Abu Yair’s Courting of Israel’s Arab Voters – A Study in Double-Dealing

A preliminary analysis conducted by the leadership of Hadash of the near-final results of Israel’s election held last Tuesday, March 23, has revealed that the much publicized effort made by Netanyahu’s Likud to significantly increase its share of the votes among the Arab communities was largely a failure. However, a deeper look at this dynamic only reinforces the understanding of what Netanyahu more basically sought to achieve during his recent duplicitous courting of Arab voters in Israel, a move which, for now at least, has been crowned with a significant degree of success.

Arab voters in Nazareth, last Tuesday, March 23, 2021

Arab voters in Nazareth, last Tuesday, March 23, 2021 (Photo: Al-Ittihad)

In the months leading up to this week’s elections for the 24th Knesset, the fourth election in only two years, Netanyahu launched an unprecedented charm offensive aimed at the Arab public, claiming – to his own base – that they could net him 2-3 seats in the Knesset, a critical margin in the chronically deadlocked parliament. Until now, most Arabs in Israel had vigorously opposed Netanyahu, because of his systematic and chronic racist incitement against them which clearly reflects his notoriously ideological enmity towards the indigenous national minority, so much so that he, along with the Zionist establishment, refuses to accept the very existence of such a collective identity; an animus that has most egregiously manifested itself in the relatively recent past in two laws that Netanyahu’s minions ushered through the Knesset: the 2017 “Kamenitz Law”, which deliberately focuses its threats of demolition on tens of thousands of “illegally constructed” homes in the Arab communities; and the 2018 “Nation-State Law” which enshrines the notion of exclusively Jewish sovereignty within the State of Israel. All of this is to say nothing of the government’s and police’s implausibly coincidental inability to rein in the escalated wave of violent, gangland crime plaguing the Arab community for the last two years.
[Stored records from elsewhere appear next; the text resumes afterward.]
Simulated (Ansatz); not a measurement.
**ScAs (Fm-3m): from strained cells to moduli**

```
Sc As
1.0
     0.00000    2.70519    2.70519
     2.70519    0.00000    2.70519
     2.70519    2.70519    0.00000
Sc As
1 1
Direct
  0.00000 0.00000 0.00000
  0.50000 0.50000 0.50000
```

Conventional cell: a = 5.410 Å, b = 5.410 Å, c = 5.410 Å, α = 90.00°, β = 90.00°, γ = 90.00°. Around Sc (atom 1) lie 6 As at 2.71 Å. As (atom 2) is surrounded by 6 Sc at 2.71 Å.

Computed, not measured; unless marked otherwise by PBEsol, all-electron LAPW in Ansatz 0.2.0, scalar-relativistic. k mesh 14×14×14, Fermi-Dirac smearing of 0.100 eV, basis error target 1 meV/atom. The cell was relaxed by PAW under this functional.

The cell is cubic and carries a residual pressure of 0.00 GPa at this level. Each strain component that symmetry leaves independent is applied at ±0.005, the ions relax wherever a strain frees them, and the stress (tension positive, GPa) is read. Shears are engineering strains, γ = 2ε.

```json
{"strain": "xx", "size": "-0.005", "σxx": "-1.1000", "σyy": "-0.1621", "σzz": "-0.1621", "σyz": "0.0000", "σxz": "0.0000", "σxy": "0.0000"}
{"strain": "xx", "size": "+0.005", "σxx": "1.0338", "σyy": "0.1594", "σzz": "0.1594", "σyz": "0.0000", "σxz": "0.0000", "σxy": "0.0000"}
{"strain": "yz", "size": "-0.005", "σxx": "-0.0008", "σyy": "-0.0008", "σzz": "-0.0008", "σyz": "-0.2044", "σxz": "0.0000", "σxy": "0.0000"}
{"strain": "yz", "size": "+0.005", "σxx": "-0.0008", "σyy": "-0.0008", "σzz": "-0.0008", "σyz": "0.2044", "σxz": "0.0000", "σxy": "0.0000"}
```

At first view, Netanyahu’s new, uncharacteristic tactic of purportedly “embracing Israel’s Arab voters,” was diametrically the opposite of that taken in earlier, openly racist electoral remarks he has made about them. For example, in the afternoon and early evening hours on election day for 20th Knesset, March 17, 2015, Netanyahu sought to motivate his own electoral base to get out and vote by warning, in his words, the “Arabs were flocking to the polls in droves” to vote for the then new Joint List (a bestial metaphor for which he would ultimately apologize – but only after a full year had passed). Four years later, during the April 9, 2019 election for the 21st Knesset, hirelings contracted by the Likud were discovered wearing secret body cameras, less to spy on Arab-Palestinian citizens of Israel at their local polling stations than to intimidate them from even coming out to vote. The discovery of the cameras was, in fact, widely blamed for contributing to low voter turnout throughout the community on that election day. Less than half a year after that, during the final weeks leading up to the September 17 election for the 22nd Knesset, Netanyahu’s Likud made efforts to legislate the presence of “security cameras” that were to be placed in polling stations around the country. This effort was suspended only on the virtual eve of the vote after the head of the Central Elections Committee and the Attorney General vociferously came out against such a move.

In light of this record of racist incitement, did Netanyahu’s new tone towards Arab voters in the last couple of months actually reflect some sort of change of heart, or something else? In retrospect, with Arab turnout on this week’s election day having reached an historic nadir of only about 44.2%, and some 36,000 votes needed for a single Knesset seat, it seems doubtful that the Arab vote could ever have amounted to significant gains for the prime minister, more particularly so if the percentage of those voting had been significantly greater. Indeed, the numbers bear this out this skepticism.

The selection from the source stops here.